Have You Herd? Ruminants, Grazing and the Future of Sustainable Viticulture

Chewing the cud with Jordan Lonborg and Nathan Stuart from Tablas Creek Vineyard in Paso Robles, CA.

At Arable, we are always talking about what we are doing right, how we can do better, and ways we can measure the difference. It is fun to meet others with a similar mindset towards sustainable farming. Here we talk with some of the viticulture team at Tablas Creek to learn about their vineyard, livestock practice, Demeter certification and, of course, their sheep.
Our visit to Driscoll’s
Ruminants among the vines at Tablas Creek Vineyard (photo by Brittany App).
Arable Labs: It has been a wild season for California winegrapes; finally the end of the drought, record-breaking heat spikes at the end of August and early September, and then the horrific fires all across Napa last month.
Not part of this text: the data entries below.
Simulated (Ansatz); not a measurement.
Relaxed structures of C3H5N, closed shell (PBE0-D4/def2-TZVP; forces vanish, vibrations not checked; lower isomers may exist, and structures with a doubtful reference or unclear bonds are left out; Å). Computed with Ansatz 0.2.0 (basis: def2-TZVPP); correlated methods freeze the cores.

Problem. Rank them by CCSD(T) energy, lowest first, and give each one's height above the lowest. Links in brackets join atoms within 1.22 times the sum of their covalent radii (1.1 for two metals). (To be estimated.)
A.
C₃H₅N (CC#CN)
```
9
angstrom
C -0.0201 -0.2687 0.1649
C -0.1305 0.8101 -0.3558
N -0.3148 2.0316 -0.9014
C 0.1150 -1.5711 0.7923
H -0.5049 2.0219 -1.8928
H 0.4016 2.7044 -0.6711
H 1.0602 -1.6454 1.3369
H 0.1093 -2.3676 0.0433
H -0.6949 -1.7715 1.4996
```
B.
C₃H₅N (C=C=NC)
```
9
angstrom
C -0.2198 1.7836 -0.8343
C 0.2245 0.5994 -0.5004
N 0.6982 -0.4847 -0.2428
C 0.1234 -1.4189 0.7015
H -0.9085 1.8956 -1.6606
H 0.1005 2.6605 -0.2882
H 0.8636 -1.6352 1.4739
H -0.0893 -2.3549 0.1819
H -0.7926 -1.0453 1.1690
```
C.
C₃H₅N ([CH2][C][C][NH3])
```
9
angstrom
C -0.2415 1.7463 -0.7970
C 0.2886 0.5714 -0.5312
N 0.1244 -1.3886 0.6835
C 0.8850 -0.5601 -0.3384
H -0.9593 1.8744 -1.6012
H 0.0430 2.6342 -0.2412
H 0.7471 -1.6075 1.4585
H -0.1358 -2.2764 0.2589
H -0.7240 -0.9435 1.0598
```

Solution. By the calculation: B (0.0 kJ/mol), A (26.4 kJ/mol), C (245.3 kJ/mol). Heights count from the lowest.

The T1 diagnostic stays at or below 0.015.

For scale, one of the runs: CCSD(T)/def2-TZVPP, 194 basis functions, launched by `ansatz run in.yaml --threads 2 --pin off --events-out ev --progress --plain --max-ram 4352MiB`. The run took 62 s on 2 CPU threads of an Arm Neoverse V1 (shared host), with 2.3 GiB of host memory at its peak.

Tablas Creek: Yes, we had 43 inches of rain this winter; Rocky Butte two ridges over from us had 90 inches! There was water bubbling out of parts of the soil in some places. If you look on a map, our property is about 13 miles from the Pacific Ocean covering about 106 planted acres. Roughly 70 percent of our acres are irrigated, the rest dry-farmed. Our irrigation setup allows us to farm the vine and manage grape cultivation on a vine-by-vine basis. Because of the ample rainfall and complete soil profile, both the clusters and berries were slightly larger than in years past; we had to drop a good amount of fruit and our yields were still 30 percent higher than average.

AL: What were the challenges this season?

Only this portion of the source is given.